He has 21 so far – almost as many as the 25 he took with the win in Napoli, a ‘category-C’ stage which offers half as many points to the winner as the flattest days of the Giro. More are on the way, too.
“I will chase points in any ways. Some days it’s going to be for the victories in the sprints, and some days it will be in the breakaways,” Pedersen said.
“I don’t aim for any specific breakaways with Bauke Mollema or Toms Skujins, but if I end up in the break with them and I can get some points, and they can fight for the stage victory, then, of course, it’s really nice.”
The battle for the points jersey might end up coming down to who is willing to make a move in the mountains. The high-mountain stages 13 and 19 to Crans-Montana and Tre Cime di Lavaredo, for example, offer a 12-point sprint before a mountain is climbed. Other hard days – stage 15 to Bergamo and stage 16 to Monte Bondone – lock the sprints away after first-category climbs.
Before the tribulations of the final week, though, lies a gentler offering with a handful of sprint chances.

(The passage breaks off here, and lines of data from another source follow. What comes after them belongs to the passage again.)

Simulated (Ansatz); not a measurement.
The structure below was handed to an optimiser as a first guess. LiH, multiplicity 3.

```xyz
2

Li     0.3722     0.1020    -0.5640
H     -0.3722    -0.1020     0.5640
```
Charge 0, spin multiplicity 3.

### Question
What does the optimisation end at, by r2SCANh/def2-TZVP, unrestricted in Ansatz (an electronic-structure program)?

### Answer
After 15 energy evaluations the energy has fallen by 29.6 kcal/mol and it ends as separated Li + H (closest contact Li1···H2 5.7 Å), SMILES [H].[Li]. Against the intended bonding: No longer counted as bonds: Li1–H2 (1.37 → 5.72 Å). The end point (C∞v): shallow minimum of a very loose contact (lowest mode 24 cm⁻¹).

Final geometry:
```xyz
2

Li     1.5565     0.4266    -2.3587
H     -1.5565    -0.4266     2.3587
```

The hardest of the trio of stages coming up – number 12 to Rivoli – could bear witness to a repeat of events in Melfi, where the pure sprinters were distanced on the late climbs as Trek-Segafredo and Jayco-AlUla helped their men Pedersen and Matthews to the top spots. Pedersen is not so sure, though.
“I think we already tried to drop the sprinters when Michael beat me in the final,” he said. “I don’t see that it’s that easy to drop them. Again, we will take it day by day, and we will see how the legs are feeling.
“Also, I don’t want to roast the whole team in one day, so we really have to watch out and do it in a good way.”